So as I’m sure you’ve probably noticed by my previous entries on my blog, I am easily distracted by new fun things, and I’m heavily limited by my hobby budget (about $50/mo and it’s the first thing to get cut when my family needs money). It’s been said before that time is money. For me, money is time! I have plenty of time to invest in playing with all of the toys I buy, but since money is tight I sometimes have to make careful consideration in what toys I invest my money in.
So I was thinking. led matrixes are cool and all, but do I really want to invest my money in a new circuit that is only KIND OF COOL? Heck no. Thus I have back-burnered my blinky lights in lieu of something way more awesome. A robot.
My plan with this robot is to focus on simplicity and flexibility in design. Stage one is going to be building the wheels, transmission, and chassis since these are the base of the robot and probably the most significant parts. For this I’ve chosen the following components from sparkfun.com
- increased surface area contact means more torque transfered to linear power.
- duh, tank treads are super cool.
Here’s an example of what the chassis, wheels, and motor assembly should look like when completely assembled.
For the time being, I’m anxiously clicking the FedEx tracking link. but I should have more to post on this by this weekend when I get the parts.

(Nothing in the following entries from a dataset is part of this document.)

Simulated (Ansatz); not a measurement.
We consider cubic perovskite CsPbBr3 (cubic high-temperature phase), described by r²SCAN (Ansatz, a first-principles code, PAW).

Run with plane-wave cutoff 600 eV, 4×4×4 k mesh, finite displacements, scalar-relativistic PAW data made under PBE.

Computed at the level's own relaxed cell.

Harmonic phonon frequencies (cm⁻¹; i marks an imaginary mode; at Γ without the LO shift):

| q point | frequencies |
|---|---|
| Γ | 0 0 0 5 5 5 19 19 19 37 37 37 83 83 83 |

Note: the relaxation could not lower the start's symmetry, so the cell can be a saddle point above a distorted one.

For phase 2, I’m designing an all purpose control board for the robot. I’m going to put quite a bit of work and research into designing the control board before I get a prototype made because I really only want to do this once. At the center of the control board will be the ATmega328P microcontroller (my favorite for innumerable reasons) clocked externally at 16MHz via a crystal oscillator and programmable via a 10 pin ICSP. The board will also contain the power subsystem, which will provide busses at 5V and 3.3V (common power supply for most IC’s), An RS-232 UART subcircuit for debugging and communication with the PC, a breakout for an XBee wireless module(future planned addition), a buzzer, and breakout ports for all of the remaining usable pins. You might notice that the control board contains no permanent I/O as far as sensors and displays are concerned. I am trying to keep the main board as simple as possible, but with the ability to add on or remove additional devices as I see fit by designing them externally and interfacing them with the broken out pins on the micro. This way I can easily add or change any peripherals and continuously learn new things using my robot as a base platform.